On Tue, 2009-06-30 at 10:22 +1000, Robert Edwards wrote:
> Would this be in addition to a unique constraint on (a, b, c) (for the
> cases where c is not null)?
That depends on your app's needs. Do you need to enforce uniqueness of
(a,b,c) ? Or of (a,b) where c is _not_ null? If so, then yes, that's in
addition to the existing unique index over a, b and c.
If you're happy to permit multiple identical (a,b,c) sets so long as c
is null, then there's no need for the additional index.
> In the real app. a and b are not null ints and c is a date. The date
> indicates if and when a row has expired (there are other columns in the
> table). I am trying to avoid having separate columns for the "if" and
> the "when" of the expiry.
Sounds fairly sensible to me, though I have the unsubstantiated feeling
that sometimes storing a boolean + date can help the database optimise
queries better.
If you do store a boolean and a date, add a check constraint to ensure
sanity:
CHECK ( is_expired = (expired_date IS NOT NULL) )
since you don't want a valid expired_date for an unexpired row, or a row
that expired at an unknown time.
> One alternate would be to use a date way off into the future (such as
> the famous 9/9/99 case many COBOL programmers used back in the 60's...)
> and to test on expired < now ().
Ick. Ick. Ick.
> Another option is to use a separate shadow table for the expired rows
> and to use a trigger function to "move" expired rows to that shadow
> table. Then need to use UNION etc. when I need to search across both
> current and expired rows.
That can work. It might be worth using inherited tables so you have a
single parent table that has rows from both history and live tables,
though.
Often a partial index on the main table works just as well, though.

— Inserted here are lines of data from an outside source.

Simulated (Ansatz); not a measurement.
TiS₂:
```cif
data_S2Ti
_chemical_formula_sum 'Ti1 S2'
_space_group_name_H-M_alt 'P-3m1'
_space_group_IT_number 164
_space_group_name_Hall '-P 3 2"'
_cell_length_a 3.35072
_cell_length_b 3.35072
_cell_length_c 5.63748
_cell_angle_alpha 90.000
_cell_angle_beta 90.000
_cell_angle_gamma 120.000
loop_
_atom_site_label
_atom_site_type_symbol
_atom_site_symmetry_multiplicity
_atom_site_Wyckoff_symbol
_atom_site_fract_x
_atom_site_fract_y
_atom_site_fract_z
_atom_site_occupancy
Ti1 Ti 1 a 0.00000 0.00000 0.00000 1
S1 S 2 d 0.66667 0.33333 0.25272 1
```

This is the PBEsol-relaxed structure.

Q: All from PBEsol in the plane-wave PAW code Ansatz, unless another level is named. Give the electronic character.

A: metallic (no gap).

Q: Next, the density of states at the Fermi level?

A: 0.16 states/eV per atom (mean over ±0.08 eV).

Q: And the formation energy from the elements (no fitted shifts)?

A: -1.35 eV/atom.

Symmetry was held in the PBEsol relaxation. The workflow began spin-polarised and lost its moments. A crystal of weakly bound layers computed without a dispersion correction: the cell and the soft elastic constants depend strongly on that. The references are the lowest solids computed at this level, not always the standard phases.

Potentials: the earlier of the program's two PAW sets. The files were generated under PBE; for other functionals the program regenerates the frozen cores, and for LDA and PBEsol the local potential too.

That's another benefit to adding the index on (a,b) where c is null:
it's a smaller index that takes up less memory and can be scanned much
faster.
Unlike partitioning the data into separate tables, though, you'll still
have a mix of expired and unexpired rows in the table heap. The data of
interest will be scattered across more blocks, so the index will be
bigger and more data will have to be read in to satisfy a `where c is
not null' constrained query. So a partial index isn't _as_ good as
partitioning the data - but it's quite a bit easier.
--
Craig Ringer